Malaysia hit 32% renewable energy installed capacity in 2025 — comfortably past the 20% interim target for that year. From here the official goal is 40% by 2035 and 70% by 2050. As an installer working on residential and commercial Solar ATAP every week, what this milestone tells us is straightforward: solar policy in Malaysia is durable. The programmes we're putting customers into today aren't going to be quietly retired next year.
- 32% renewable energy installed capacity (vs 20% target for 2025)
- 40% RE by 2035 — next NETR milestone
- 70% RE by 2050 — long-term decarbonisation goal
- RM 16.5 billion RE investments from GLICs and GLCs in Budget 2026
- CRESS projected to generate RM 3.5 billion in private RE investments
Why the 2025 target was beaten
Solar PV did most of the heavy lifting. LSS rounds 1 through 5+ collectively cleared over 6 GW of utility-scale solar by end-2025, and NEM Rakyat plus commercial NEM filled additional capacity at rooftop scale. The FiT legacy fleet (mostly biomass, mini-hydro, and early solar) added a steady contribution, and Sarawak's hydro continued to dominate the non-solar mix. For Peninsular Malaysia specifically, solar is now the workhorse — there's no realistic substitute that scales fast enough to hit 40% by 2035.

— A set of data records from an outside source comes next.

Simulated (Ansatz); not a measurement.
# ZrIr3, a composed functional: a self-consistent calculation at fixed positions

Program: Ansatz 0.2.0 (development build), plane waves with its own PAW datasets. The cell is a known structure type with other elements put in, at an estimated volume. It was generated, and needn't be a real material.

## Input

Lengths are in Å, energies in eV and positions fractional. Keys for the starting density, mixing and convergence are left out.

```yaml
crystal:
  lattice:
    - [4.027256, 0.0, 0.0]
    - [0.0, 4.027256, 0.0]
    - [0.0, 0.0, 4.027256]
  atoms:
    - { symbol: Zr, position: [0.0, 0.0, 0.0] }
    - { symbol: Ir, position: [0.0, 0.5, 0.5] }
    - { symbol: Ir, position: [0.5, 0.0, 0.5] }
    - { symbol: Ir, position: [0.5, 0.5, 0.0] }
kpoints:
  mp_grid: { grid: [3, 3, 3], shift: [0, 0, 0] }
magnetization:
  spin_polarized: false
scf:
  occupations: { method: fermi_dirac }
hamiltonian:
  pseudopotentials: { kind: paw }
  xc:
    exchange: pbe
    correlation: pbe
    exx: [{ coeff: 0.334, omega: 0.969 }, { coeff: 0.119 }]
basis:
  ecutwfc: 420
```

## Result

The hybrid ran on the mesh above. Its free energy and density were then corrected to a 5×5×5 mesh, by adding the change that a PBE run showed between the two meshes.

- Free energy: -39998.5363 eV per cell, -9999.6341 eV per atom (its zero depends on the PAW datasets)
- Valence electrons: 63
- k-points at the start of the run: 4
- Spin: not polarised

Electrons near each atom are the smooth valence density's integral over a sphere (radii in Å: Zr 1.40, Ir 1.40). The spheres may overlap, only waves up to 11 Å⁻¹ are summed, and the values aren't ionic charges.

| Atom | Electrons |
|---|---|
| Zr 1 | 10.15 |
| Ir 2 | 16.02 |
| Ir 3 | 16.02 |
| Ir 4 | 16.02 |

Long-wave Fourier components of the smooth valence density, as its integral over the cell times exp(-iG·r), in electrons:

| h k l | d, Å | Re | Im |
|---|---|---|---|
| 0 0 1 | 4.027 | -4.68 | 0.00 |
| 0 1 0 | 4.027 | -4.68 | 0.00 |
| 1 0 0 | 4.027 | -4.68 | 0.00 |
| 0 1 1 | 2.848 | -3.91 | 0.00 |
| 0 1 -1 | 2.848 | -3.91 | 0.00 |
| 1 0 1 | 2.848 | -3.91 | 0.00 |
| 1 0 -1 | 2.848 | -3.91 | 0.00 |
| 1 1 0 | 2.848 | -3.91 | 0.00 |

What changes between 32% and 40%
Closing the gap needs roughly 10-15 GW of new RE additions over the next decade, depending on demand growth. The pipeline is already partially there: LSS6 (~2 GW), Solar ATAP (500 MW residential annual ceiling), CRESS (500 MW first window), and the Masdar–MIDA 10 GW corporate roadmap. We see this in our own pipeline too — commercial customers in Klang Valley are signing today on the assumption that GITA, NEM credits, and Solar ATAP rules stay broadly stable through 2030.
What this means for you as a buyer
The 40% target is a long-run signal to the market. For homeowners and SMEs weighing solar in 2026, the meaningful read is: the supporting incentives — GITA for business, SuRIA Home for residential — sit inside a multi-decade policy window, not a 12-month experiment. We tell prospective customers the same thing we tell ourselves as a Sdn Bhd: the policy direction is one-way. Install in 2026 to capture current incentives; install in 2030 and you'll likely still benefit but the rebates will probably be different.